Another nice benefit of immutable structures is that you can locally cache instances of them and reuse them across multiple threads without fear of unexpected behaviors as would be the case if they were mutable.
For instance, suppose you are using an external caching service such as memcached or Velocity or some other equally simplistic distributed hashtable service. You could just use the C# client library and call it good enough. However, that is being wasteful with resources given a short-lived context like a web request scenario. What you really want is to pull each object from the cache once and only once in your context.
The safest way to get this job done is to place a local hashtable in your process in front of the cache provider. On the first request for the cache key you'd pull down the serialized byte stream that represents the object you wish to use and store that byte stream in your local hashtable. On subsequent requests for the same cache key, just look up the byte stream in the local hashtable and deserialize the object to a new instance for each request. This is to prevent multiple redundant trips to the cache server node for the same information that assumedly has not changed over the lifetime of your context.

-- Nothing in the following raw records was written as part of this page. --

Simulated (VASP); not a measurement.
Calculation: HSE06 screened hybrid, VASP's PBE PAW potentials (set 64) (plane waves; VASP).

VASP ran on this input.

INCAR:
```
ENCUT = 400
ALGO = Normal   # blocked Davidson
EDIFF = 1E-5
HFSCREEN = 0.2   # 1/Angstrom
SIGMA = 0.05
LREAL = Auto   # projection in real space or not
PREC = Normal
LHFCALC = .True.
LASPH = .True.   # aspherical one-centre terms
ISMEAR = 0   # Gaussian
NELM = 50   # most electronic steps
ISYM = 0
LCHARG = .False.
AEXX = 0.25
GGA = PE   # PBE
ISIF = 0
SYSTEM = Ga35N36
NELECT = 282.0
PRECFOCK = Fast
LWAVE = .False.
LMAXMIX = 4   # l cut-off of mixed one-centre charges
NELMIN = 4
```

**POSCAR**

With immutable structures, you could deserialize the byte stream only once on the first request and get away with storing the deserialized instance in the hashtable instead of the byte stream and just share that one single immutable instance of your object. This obviously cuts down on deserialization penalties which can add up rather quickly if your consuming code is written in such a fashion that it does not care how many calls it makes to the caching provider, assuming the cache is faster than querying your underlying data store.
Perhaps this is more of a subjective answer, but it's a specific problem that can be solved uniquely by using immutable structures so I thought it was relevant to share.